A person "aggrieved" by diverting or stopping a Highway, s. 88, 5 & 6 W. 4, c. 50, does not include one who only uses the road as one of the general public; to bring a person within this phrase he must be living in the neighbourhood of the Highway, and in the habit of using it (R. v. Taunton St. Mary, 3 M. & S. 465: R. v. Incledon, 1 Ib. 268: R. v. Williamson, 7 T. R. 32: R. v. Townsend, 5 B. & Ald. 420: Vf. Glen on Highways, 390).

As to who is "a party aggrieved," within s. 253, Public Health Act, 1875, by fabricated voting papers; V. Verdin v. Wray, 46 L. J. M. C. 170; 2 Q. B. D. 608; 41 J. P. 484. The Clerk to a Local Board, who fearing dismissal resigns, is not, within that section, "a party aggrieved" by a disqualified person acting on the Board (Rochfort v. Atherley, 1 Ex. D. 511).
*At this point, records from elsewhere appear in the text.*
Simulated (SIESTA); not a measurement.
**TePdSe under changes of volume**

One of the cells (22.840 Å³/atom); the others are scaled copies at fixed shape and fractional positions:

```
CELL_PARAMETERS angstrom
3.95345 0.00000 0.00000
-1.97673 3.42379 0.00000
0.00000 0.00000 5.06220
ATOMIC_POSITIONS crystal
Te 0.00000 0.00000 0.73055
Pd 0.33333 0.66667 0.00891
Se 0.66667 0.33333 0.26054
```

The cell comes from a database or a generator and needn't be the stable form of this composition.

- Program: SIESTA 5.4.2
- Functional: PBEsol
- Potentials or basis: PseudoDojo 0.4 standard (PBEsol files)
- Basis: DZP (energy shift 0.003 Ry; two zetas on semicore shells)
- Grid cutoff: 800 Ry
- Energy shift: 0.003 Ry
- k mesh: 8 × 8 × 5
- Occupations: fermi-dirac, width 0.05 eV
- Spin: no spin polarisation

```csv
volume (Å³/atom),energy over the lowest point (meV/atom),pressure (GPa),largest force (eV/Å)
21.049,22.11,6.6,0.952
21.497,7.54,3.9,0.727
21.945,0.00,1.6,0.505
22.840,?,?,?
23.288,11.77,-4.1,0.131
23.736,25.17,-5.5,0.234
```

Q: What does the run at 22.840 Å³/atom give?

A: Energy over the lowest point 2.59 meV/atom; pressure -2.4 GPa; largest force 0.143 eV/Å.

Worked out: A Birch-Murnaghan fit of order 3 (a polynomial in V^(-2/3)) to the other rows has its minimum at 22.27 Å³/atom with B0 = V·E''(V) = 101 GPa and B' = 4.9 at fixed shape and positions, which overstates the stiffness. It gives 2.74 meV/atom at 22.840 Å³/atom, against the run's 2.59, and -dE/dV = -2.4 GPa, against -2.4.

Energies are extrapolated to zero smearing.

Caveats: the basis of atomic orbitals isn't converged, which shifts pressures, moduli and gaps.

"Whether the near relations of a person whose body has been disinterred for dissection, are 'parties aggrieved' is doubtful" (Dwar. 689, 690, citing R. v. Toole, 1 M. & R. 728).

As regards a Qui Tam action; V. Boyce v. Higgins, 23 L. J. C. P. 5 ; 14 C. B. 1: Hollis v. Marshall, 27 L. J. Ex. 235; 2 H. & N. 755 : R. v. Blanshard, 30 J. P. 280: Robinson v. Curry, 50 L. J. Q. B. 561; 7 Q. B. D. 465.

Vh. article discussing this word, 51 J. P. 705.

AGREED AND DECLARED." The rule is that where you have such words as 'It is hereby agreed and declared between and by the parties to these presents,' that some one will do an act or make a payment, and that some one is a party to the deed, it is a covenant by him with the others, not a covenant by all of them. Anything more absurd than to hold it a covenant by all of them could not be imagined. Suppose you had these words; Provided always it is hereby agreed and declared between and by the parties to these presents that the said A. B. shall pay £5000 to the said C. D. on the 6th of January next,' it would be absurd to say that this amounts to a covenant by C. D., the recipient of the money, that A. B. shall pay him, as well as a covenant by A. B. that he will pay him. If, therefore, we find that no act is to be done except by one of the parties, these words only amount to a covenant by that one party with the others" (per Jessel, M.R., Dawes v. Tredwell, 18 Ch. D. 359 cited and applied by Kay, J., in Re De Ros, 55 L. J. Ch. 73, and in which case it was held, on the construction of the deed, that the wife's after-acquired separate estate was bound, although the direct covenant to settle same was only entered into by the husband. Vf. Elph. 426, 502 : Ramsden v. Smith, 23 L. J. Ch. 757; 2 Drew. 298: Butcher v. Butcher, 14 Bea. 222: Re D'Estampes, 53 L. J. Ch. 1117; 32 W. R. 978. The

lastly named case was also decided by Kay, J., and in his judgment he reviews the previous authorities).

AGREEMENT.-" Agreamentum is a word compounded of two words,-viz., of aggregatio and mentium, so that aggreamentum cst aggregatio mentium in re aliqua facta vel facienda. And so by the contraction of the two words, and by the short pronunciation of them, they are made one word, viz., aggreamentum, which is no other than an union, collection, copulation, and conjunction of two or more minds in anything done or to be done" (Reniger v. Fogossa, Plowd. 17a. Va. Com. Dig. "Agreement," and per Ellenborough, C. J., Wain v. Warlters, 5 East 16; 2 Sm. L. C. 266). In Wain v. Warlters, it was held that "Agreement," in the Statute of Frauds, meant the whole agreement, including the consideration for it: a. obs. of Cockburn, C.J., Williams v. Lake (29 L. J. Q. B. 1). But the Agreement or Contract" justifying a stoppage out of wages under the Truck Act (1 & 2 W. 4, c. 37, s. 23), need not specify the amounts to be deducted (Cutts v. Ward, 36 L. J. Q. B. 161; L. R. 2 Q. B. 357; 15 W. R. 445; 15 L. T. 614).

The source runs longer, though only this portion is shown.